Customizing Troubleshooting Data

2014-08-25

So you are doing some troubleshooting, but the data just isn't cooperating. You've looked at logs, and at operational/transactional data stores, but you still don't have metrics that match the "success rate" as I told you about in previous posts. The whole Troubleshooting Chart seems like B.S. if you don't have data ready at hand. Yeah, I've been there, and it does seem tough.

But you can make data. In fact, you can probably make better data than you are likely to find by happenstance, given that you can tailor it to more closely match customers' perceptions and better structure it for analysis and presentation.

Transforming Data

The simplest method is to transform data you already have, but cannot directly use, into usable data. This requires some time and effort to do the transformation, but you can start now if you have the data. Some simple examples include:

Merging Data - Your transactional data set doesn't contain all records from the same source, so being able to mash a couple sets together can allow you to put outcome values (success/fail) and categorical attributes (customer, feature, etc.) in one place. This might give you more options for filtering the data, or simply improved display of the results (having customer name instead of just a numerical ID). Merging data sets is technology dependent, but a relational database can do this easily and Excel's VLOOKUP feature is not too much harder.

Continuous Values to Success/Failure - Suppose customers complain about slow web page performance rather than actual errors. Your web logs do contain time data, but the duration values are contiguous and it isn't obvious what values are 'good' vs. 'bad'. I would consider picking an arbitrary value for an acceptable page generation time, then grading all of the pages against that value to get success/fail scoring. You will probably have to adjust the threshold a few times to understand what customers are complaining about. You can then sum up the success/fail values to get success rates by time, customer, etc.

Parsing Logs - Sometimes your data set is trying to escape from a large volume of verbose text logs. I find this to be the case when error logs have values like dates, customer names, and error types, but it's hard to distill this into something quantitative. The output you are looking for is quantified data rows showing dates, amounts, outcomes, customers, etc. You could write custom scripts using regular expressions, your Computer Science professors would be proud of you. Or you could use any of a number of log parsing tools that support quantification as a feature (ElasticSearch and SumoLogic are examples).

Custom Data Collection

Nothing beats setting up a custom data collection system to get structured and relevant troubleshooting data. Of course, the cost is also higher, especially in terms of time you have to wait until you have a worthwhile amount of data to draw conclusions from. In my experience, this requires several days -- partly to debug the data collection itself, and then to gather several days worth of good quality data. But the results can be awesome.

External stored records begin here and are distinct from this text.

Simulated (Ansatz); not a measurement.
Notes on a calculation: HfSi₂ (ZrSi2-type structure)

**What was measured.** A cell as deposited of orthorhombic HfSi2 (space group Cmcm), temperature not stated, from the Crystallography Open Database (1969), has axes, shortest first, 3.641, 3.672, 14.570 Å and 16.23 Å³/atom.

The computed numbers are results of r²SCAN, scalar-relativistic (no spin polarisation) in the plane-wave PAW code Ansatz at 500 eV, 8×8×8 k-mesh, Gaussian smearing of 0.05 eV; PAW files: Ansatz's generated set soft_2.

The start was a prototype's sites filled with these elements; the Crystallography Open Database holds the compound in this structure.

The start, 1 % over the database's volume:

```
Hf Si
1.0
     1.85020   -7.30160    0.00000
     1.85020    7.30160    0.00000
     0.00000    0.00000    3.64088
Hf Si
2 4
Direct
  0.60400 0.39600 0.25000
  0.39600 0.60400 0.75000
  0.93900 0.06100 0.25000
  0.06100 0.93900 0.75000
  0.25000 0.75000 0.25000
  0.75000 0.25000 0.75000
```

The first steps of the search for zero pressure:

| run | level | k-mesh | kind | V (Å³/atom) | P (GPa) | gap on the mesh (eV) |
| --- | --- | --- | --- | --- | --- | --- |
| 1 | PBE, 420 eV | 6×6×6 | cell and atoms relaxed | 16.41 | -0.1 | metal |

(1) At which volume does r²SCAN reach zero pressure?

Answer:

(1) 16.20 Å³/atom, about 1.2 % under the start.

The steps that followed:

FTP Problems - I worked an issue where customers reported problems transferring files to our FTP server. The reports were initially dismissed as 'crazy' because manual attempts to reproduce the issue successfully accessed the server. I set up a scripted process to send and receive files at regular intervals and capture errors. After several days, it became clear that customers were not crazy, that a significant number of attempts were failing. Once we established belief in the problems, several fixes were identified and applied to improve reliability.

Reports Not Accessible - In another similar issue, customers accessing a custom report solution complained that it was intermittently unavailable. Again, these complaints were regarded as 'crazy', because manual attempts to reproduce the issue successfully accessed the reports. I again set up a scripted process to check the reports from the external endpoint used by customers, and found that it was indeed intermittently available. Again, armed with the knowledge that the problems were real, we were quickly able to determine differences between internal and external access that caused the problems experienced by customers.

Memory Leaks - While troubleshooting an application server that seemed to have gone insane, we noticed that memory utilization was rather high. When restarting the process caused the insanity to disappear, we decided to investigate memory leaks. We were not in the habit of watching memory closely, and we did not gather statistics in a server monitoring package. So I set up a script to check the memory on all of our application servers on a regular basis. After waiting a day, we were able to see strong evidence of memory leaks.

You will have to make your own judgement about the cost of custom data collection vs. the severity of your issue. Again, the waiting time to get a significant data set is the worst part. I'll follow up with another post about the hands-on mechanics of collecting data and making these custom collection scripts easier.